If you decide to go into GI research now, you likely waste your time. Others will solve it before you. Even if you decide to implement existing methods, trying this and that, you may waste time as well. Personally i made this decision many years ago and to produce results (hopefully soon), i've made some sacrifices: Stop working an a game, Stop working on second interests, mainly about characters: walking ragdolls, improved skinning, muscle and bones simulation, correct anatomy - similar interests to yours. There is not enough time for everything, so i just think you should keep your focus on characters, and don't try to deal with unsolved problems about lighting.

JoeJ

4,399

April 24, 2018 06:51 AM

Here is a recent VXGI presentation from NV: http://on-demand.gputechconf.com/siggraph/2014/presentation/SG4114-Practical-Real-Time-Voxel-Based-Global-Illumination-Current-GPUs.pdf

Some tricks about dealing with the limitations - i'm surprised they offer anisotropic voxels, but guess it's a high end GPUs feature.

(I'm even more surprised about their claim they've invented 'clipmaps instead octree' - what's next? Maybe they invented the wheel as well? )

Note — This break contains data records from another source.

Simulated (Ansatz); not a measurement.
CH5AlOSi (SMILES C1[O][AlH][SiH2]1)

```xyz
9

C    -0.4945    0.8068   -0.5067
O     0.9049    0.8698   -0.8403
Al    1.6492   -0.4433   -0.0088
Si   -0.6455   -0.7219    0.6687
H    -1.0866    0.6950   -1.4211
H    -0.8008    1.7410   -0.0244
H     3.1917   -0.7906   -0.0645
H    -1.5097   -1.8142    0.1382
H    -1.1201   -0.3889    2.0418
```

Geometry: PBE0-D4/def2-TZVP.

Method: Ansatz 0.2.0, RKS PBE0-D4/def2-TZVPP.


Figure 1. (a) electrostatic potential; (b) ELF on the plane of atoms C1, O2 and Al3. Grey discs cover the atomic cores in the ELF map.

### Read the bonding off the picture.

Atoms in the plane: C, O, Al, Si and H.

Edit: picked the old presentation accidently, here's the new one: http://developer.download.nvidia.com/assets/gameworks/downloads/secure/GDC18_Slides/Advances in Real-Time Voxel-Based GI - GDC 2018.pdf?7vYTOyxJCLXubKH1AR2CPtOlLNPbFGukj0ThdO5JdNcV0uE_B6jwD9PUCWXwhNaZweCTUbBQts_WE5JwjLOjGDtfSWGLj9JMLa6pigXEjMalOCbBomdpVtSsb5DOK-y1lIUrUl3KV0NSyMxo1Ofza1mDosiD4awrRzJEMDn8Pg223j71nQRNjyF-rjOaxWVTxgXhHRWTlgCFuc6slonL-Tk1qs6DKCWYu40tMxc5kQ

Seems they dropped anisotropc voxels now. (Usually you get the same advantage just by doubling resolution, which is cheaper).

Vilem Otte

3,390

April 25, 2018 12:21 AM

@JoeJ My feelings about VXGI are somewhat mixed (and you may remember me implementing it here on DX12, and it's actually one of the features in my engine now).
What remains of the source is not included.